The old axiom, “If you don’t like St. Louis weather, just stick around and it will change” proved true in mid-May. One day we were enjoying temperatures in the 50’s — and the next day it was almost 90 degrees, sending most of us rushing to our thermostats to turn on our air conditioners. We like to be comfortable! And scientists tell us that it will only be a matter of time before we are all wearing smart, thermo-regulated clothing that can help us feel cool and comfortable all day long!
We may be getting better at controlling the climate in our outer world, but we seem less successful controlling our internal guidance system! In Letter from the Birmingham Jail , Dr. Martin Luther King, Jr. made the distinction between being a thermometer or a thermostat. A thermometer is a reactionary instrument that reads and reflects the outer environment. It doesn’t change the temperature; it is designed to be influenced by it. In contrast, a thermostat sets the desired temperature without regard to the current environment. It doesn’t react; it regulates. So, the question for each of us is, “Am I a thermometer or a thermostat?”
Too often we seem to be thermometers, reading and reacting to outside stimuli. If someone asks, “How do you feel today?” we might say, “I don’t know. I have to check the weather forecast, the stock market and/or the traffic report.” Or, “I have to see what my partner’s mood is, or wait until I get to work to see how my boss treats me.” In this consciousness we become happy, sad, fearful, or angry based on what others do and say. And sometimes we hear people say, “He made me SO mad” or “She really upset me.” The truth is no one can affect our mood without our consent! Unity legend Reverend Eric Butterworth wrote, “No one ever makes you mad. No one gets you upset. You are upset because you are ‘up-set-able.’”
When we choose to live as thermostats, we take our cues from our internal guidance system. We control the climate wherever we are. When a friend or colleague hurls hurtful comments at us, we refuse to take them personally. When someone is unkind or angry, we respond with love. When chaos surrounds us, we respond with peace.

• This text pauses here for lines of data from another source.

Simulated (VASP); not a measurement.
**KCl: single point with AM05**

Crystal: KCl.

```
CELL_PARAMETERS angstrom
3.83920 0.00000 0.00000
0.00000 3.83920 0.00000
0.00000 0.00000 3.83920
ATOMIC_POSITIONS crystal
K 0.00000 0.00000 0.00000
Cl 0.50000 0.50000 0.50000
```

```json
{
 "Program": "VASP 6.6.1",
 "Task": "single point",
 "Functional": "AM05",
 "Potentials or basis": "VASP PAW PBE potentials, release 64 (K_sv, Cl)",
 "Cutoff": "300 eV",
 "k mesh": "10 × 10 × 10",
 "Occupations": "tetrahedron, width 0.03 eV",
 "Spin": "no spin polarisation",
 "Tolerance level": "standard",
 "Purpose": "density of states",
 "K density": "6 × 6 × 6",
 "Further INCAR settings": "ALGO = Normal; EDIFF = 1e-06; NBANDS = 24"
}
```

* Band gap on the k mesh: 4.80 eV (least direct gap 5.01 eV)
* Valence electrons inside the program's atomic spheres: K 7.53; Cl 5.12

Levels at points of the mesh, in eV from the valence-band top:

During the Sermon on the Mount, Jesus tells us, “ But if anyone slaps you on the right cheek, turn to him the other cheek also.” Metaphysically turning the other cheek means turning our pivotal souls away from negativity and hurt to a higher form of energy. Aligned in the peace of the indwelling Christ, we control the climate. And our positive energy goes out into the world and does its mighty work – establishing harmony and joy. So, through the hot St. Louis summer, let’s all set the intention to be thermostats.